Mayor’s car bought through third party
THE MAYORAL vehicle that was used by former Sol Plaatje executive mayor Mangaliso Matika – an Audi Q7 with a price tag of R1.1 million - was purchased through a third party without any written instruction.
The Section 106 investigation report has recommended that criminal charges be laid against the suspended chief financial officer (CFO), Lydia Mahloko, after she verbally instructed the accountant creditors to pay LSOGA Projects (Pty) Ltd for the vehicle.
The accountant creditors had handwritten on the face of the invoice that Mahloko had telephonically requested her on February 26 to “immediately effect payment, without any written instructions”.
The investigation task team pointed out that the fact that the request was never submitted in writing amounted to a “clear violation of supply chain management processes” and went against “best practices”.
“The refusal of the CFO to provide a written instruction is puzzling. Is it because she did not want to leave a paper trail of her instruction. If yes, why not?”
The task team also found difficulty in understanding why an amount of R5.6 million was paid for a fleet of vehicles, including the Audi Q7, through LSOGA Projects, in favour of the “normal acceptable motor vehicle dealership”.
The report indicated that fruitless and or wasteful expenditure could have been avoided if the former mayoral vehicle – a Mercedes-Benz E500 – was properly maintained and repaired.
“The Mercedes-Benz was allowed to accumulate more than 150 000 kilometres, which ultimately led to its constant breaking down and unnecessary cost to the municipality.
“The unnecessary, unexplainable delay in replacing the Mercedes-Benz led to fruitless and wasteful expenditure as no reasonable care was taken to adhere to the South African Local Government Association (Salga) mayoral handbook.”
The task team found the report drafted by the CFO for the finance committee on April 18 to be “shocking, not helpful” and “an excellent example of the CFO passing the buck”.

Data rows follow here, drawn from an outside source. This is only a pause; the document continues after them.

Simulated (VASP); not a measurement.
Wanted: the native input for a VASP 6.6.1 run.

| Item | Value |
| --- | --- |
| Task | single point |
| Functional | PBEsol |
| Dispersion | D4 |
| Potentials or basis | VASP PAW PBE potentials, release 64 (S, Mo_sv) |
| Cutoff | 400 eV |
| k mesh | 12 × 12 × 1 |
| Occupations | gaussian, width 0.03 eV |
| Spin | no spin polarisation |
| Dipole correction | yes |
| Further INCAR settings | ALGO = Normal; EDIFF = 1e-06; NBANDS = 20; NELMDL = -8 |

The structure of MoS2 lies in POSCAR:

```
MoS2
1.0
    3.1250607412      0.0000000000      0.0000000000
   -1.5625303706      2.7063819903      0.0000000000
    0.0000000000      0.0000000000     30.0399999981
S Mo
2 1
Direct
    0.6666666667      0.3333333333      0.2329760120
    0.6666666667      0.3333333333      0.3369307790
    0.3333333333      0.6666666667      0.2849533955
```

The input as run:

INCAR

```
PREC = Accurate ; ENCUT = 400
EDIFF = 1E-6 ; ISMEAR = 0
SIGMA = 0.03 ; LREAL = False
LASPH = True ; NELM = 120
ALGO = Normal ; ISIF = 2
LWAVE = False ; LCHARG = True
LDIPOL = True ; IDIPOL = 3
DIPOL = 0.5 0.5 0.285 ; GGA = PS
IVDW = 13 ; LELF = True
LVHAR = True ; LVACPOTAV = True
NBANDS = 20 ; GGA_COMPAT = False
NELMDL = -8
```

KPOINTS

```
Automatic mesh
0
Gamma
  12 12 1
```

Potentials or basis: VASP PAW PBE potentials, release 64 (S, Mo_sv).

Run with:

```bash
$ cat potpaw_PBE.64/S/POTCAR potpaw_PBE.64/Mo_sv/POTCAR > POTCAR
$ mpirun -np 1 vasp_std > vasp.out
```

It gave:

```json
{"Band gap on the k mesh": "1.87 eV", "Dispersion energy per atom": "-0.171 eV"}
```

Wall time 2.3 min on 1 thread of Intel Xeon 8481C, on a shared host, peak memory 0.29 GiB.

“Any CFO worth his or her salt is responsible for the approval and or recommendation of costs within the entity she serves. Therefore for a CFO to proclaim otherwise is indeed unacceptable. The so-called justification that there was a budget is legally untenable and cannot be considered at all.”
It believed that the CFO was “not up to date with the finances of the municipality” and advised that disciplinary measures should be instituted against the municipal manager for fruitless and wasteful expenditure.